28 JAN 2026 (WED) 16:35 - 17:05
- GEOG HKU

- 1 hour ago
- 2 min read
The Encountering of Life Insurance FDI with a Socialist Market Economy in China: Social Embeddedness, Regional Contingency and Diverse Pathways
Mr LEUNG Wai Cheong
( Supervisor: Prof G C S Lin )
Abstract:
Foreign direct investment (FDI) in emerging economies has become a widespread phenomenon in the contemporary era of globalization. The proposed research aims to broaden the theoretical framework of locational determinants of life insurance FDI in China. Conventional theories of industrial location have been concerned with the manufacturing goods, with determinants dichotomized into demand and supply perspectives.
Current literature discusses the location of life insurance FDI, mostly drawing on Dunning’s OLI framework. Demand-side factors transformed location-specific endowments of the OLI paradigm, fueling market attractiveness by adding institutional and policy incentives, among other factors. Supply-side factors appear as ownership-specific endowments that reinforce the company’s overall inherent advantages, inclusive of cost considerations. The thesis of internal (FDI holder) and external (host country) determinants of services FDI is problematic, as it is challenging to appreciate the possible spatial variations reflected in the specific societal and situational elements at different Chinese administrative levels. The current framework fails to explain why a foreign life insurer would choose, for instance, Shanghai and not Beijing, given that both municipal cities have comparable OSEs and LSEs. The research aims to propose complementary theories that are not commonly adopted in geography to enrich the existing research framework of life insurance FDI.

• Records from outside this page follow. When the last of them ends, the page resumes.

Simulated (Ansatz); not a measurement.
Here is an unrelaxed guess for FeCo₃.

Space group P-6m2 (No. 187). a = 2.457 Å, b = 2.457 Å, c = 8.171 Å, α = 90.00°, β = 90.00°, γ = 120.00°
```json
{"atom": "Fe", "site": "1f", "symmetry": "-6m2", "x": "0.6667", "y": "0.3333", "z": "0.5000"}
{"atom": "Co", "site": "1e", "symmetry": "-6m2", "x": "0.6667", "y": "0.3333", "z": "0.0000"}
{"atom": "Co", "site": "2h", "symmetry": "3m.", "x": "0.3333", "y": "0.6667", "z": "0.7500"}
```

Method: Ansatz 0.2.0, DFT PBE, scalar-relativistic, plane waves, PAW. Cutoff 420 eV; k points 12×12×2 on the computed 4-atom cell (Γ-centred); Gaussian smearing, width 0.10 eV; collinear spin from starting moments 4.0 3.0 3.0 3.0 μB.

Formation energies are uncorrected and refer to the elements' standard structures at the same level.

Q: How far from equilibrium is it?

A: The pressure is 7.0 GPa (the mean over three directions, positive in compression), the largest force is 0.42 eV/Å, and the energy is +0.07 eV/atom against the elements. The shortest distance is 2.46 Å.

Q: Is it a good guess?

The proposed research challenges the notion that multinational corporations are homogeneous entities and disputes decisions regarding life insurance FDI locations solely based on the premise of profit maximization grounded in considerations of external and internal determinants. The research objectives are to identify spatial variations in life insurance FDI across China’s provinces and cities to understand the locational determinants of FDI using published insurance statistics and fieldwork data. At the macro-level, life insurance FDI will be mapped out across 298 Chinese cities at the prefecture level and above. The mesoscale will call for a comparative study of the life insurance landscape between two Chinese provinces. A comparison of a major foreign life insurer operating in two Chinese provinces will be investigated at the microscale. Research findings will potentially contribute to enhancing understanding of the differential locational determinants of life insurance in academic research, inform policy implications, and enlighten business planning practices.